Clean UP & Dockerization eos2thm

HellenNamulinda commented 1 year ago

Hi @Gemma, This model happens not to be working. I tried it using Colab; eos2thm_colab_fetch.log

Model API eos2thm:predict did not produce an output/root/eos/repository/eos2thm/20230704093754_649836/eos2thm/artifacts/framework/predict.py: line 1: import: command not found
/root/eos/repository/eos2thm/20230704093754_649836/eos2thm/artifacts/framework/predict.py: line 2: import: command not found
/root/eos/repository/eos2thm/20230704093754_649836/eos2thm/artifacts/framework/predict.py: line 3: import: command not found
/root/eos/repository/eos2thm/20230704093754_649836/eos2thm/artifacts/framework/predict.py: line 5: syntax error near unexpected token `"."'
/root/eos/repository/eos2thm/20230704093754_649836/eos2thm/artifacts/framework/predict.py: line 5: `sys.path.append(".")'

And git clone has been taking long.

hellenah@hellenah-elitebook:~/Outreachy$ git clone https://github.com/HellenNamulinda/eos2thm.git
Cloning into 'eos2thm'...
remote: Enumerating objects: 133, done.
remote: Counting objects: 100% (133/133), done.
remote: Compressing objects: 100% (104/104), done.
remote: Total 133 (delta 27), reused 104 (delta 14), pack-reused 0
Receiving objects: 100% (133/133), 97.08 KiB | 345.00 KiB/s, done.
Resolving deltas: 100% (27/27), done.

I just checked and realized the checkpoitnt is almost 1GB; https://github.com/ersilia-os/eos2thm/blob/main/model/checkpoints/molbert_100epochs/checkpoints/last.ckpt So, I will give it time to download

HellenNamulinda commented 1 year ago

Hello @GemmaTuron, The Colab log file and Model Test on push(which failed) show that rdkit didn't install because of conflicts. So when I cloned the repo, I changed it to install using pip.

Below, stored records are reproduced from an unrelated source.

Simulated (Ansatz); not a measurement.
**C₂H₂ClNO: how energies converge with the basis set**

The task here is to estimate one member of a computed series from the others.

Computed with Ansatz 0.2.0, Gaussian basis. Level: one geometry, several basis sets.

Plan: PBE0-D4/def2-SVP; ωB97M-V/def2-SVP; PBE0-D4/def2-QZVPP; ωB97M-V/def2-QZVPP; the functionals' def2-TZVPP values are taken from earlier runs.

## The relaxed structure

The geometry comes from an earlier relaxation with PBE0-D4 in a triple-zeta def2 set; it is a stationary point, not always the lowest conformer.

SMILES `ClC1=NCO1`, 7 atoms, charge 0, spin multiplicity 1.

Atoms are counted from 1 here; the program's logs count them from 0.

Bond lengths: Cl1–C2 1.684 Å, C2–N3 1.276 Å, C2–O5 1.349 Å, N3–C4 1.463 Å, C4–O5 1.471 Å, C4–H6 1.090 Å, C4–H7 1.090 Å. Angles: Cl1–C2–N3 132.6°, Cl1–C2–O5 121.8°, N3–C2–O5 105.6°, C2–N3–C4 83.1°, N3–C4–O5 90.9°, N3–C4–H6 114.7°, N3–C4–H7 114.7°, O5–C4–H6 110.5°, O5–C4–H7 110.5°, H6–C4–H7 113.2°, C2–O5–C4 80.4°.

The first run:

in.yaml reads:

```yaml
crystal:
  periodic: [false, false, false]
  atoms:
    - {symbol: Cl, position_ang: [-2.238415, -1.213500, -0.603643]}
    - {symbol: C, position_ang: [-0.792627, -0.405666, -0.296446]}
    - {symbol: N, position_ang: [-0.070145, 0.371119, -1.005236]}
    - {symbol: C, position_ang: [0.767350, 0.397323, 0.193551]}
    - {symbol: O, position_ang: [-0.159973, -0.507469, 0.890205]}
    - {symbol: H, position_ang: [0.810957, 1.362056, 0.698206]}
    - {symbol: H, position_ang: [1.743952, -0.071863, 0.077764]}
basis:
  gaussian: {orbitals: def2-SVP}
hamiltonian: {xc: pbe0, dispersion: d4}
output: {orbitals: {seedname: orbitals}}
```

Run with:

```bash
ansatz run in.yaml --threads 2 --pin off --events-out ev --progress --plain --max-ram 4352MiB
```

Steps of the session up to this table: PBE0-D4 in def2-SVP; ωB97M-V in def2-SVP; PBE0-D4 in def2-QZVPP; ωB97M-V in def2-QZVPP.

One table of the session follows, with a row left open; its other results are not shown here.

However, on fetching the model locally, the log didn't show the exact error except Status code: 500. eos2thm_fetch_repo.log

17:49:49 | DEBUG    | Meta: None
17:49:49 | DEBUG    | Posting to predict
17:49:49 | DEBUG    | Batch size 100
17:49:49 | DEBUG    | Schema not yet available
17:50:09 | DEBUG    | Status code: 500
17:50:09 | ERROR    | Status Code: 500
17:50:09 | WARNING  | Batch prediction didn't seem to work. Doing predictions one by one...
17:50:15 | DEBUG    | Status code: 500
17:50:15 | ERROR    | Status Code: 500
17:50:21 | DEBUG    | Status code: 500
17:50:21 | ERROR    | Status Code: 500

When I tested with the predict.py, I got an error of size mismatch

(eos2thm) hellenah@hellenah-elitebook:~/Outreachy/eos2thm/model/framework$ python predict.py ~/test.csv out.csv
INFO: Setting num_physchem_properties to 123.
INFO: Setting num_physchem_properties to 123.
Traceback (most recent call last):
  File "predict.py", line 14, in <module>
    mdl = MolBertFeaturizer(path_to_checkpoint)
  File "/home/hellenah/Outreachy/eos2thm/model/framework/molbert/utils/featurizer/molbert_featurizer.py", line 66, in __init__
    self.model.load_from_checkpoint(self.checkpoint_path, hparam_overrides=self.model.__dict__)
  File "/home/hellenah/anaconda3/envs/eos2thm/lib/python3.7/site-packages/pytorch_lightning/core/saving.py", line 169, in load_from_checkpoint
    model = cls._load_model_state(checkpoint, *args, **kwargs)
  File "/home/hellenah/anaconda3/envs/eos2thm/lib/python3.7/site-packages/pytorch_lightning/core/saving.py", line 207, in _load_model_state
    model.load_state_dict(checkpoint['state_dict'])
  File "/home/hellenah/anaconda3/envs/eos2thm/lib/python3.7/site-packages/torch/nn/modules/module.py", line 830, in load_state_dict
    self.__class__.__name__, "\n\t".join(error_msgs)))
RuntimeError: Error(s) in loading state_dict for SmilesMolbertModel:
        size mismatch for model.tasks.1.physchem_head.physchem_clf.3.weight: copying a param with shape torch.Size([200, 768]) from checkpoint, the shape in current model is torch.Size([123, 768]).
        size mismatch for model.tasks.1.physchem_head.physchem_clf.3.bias: copying a param with shape torch.Size([200]) from checkpoint, the shape in current model is torch.Size([123]).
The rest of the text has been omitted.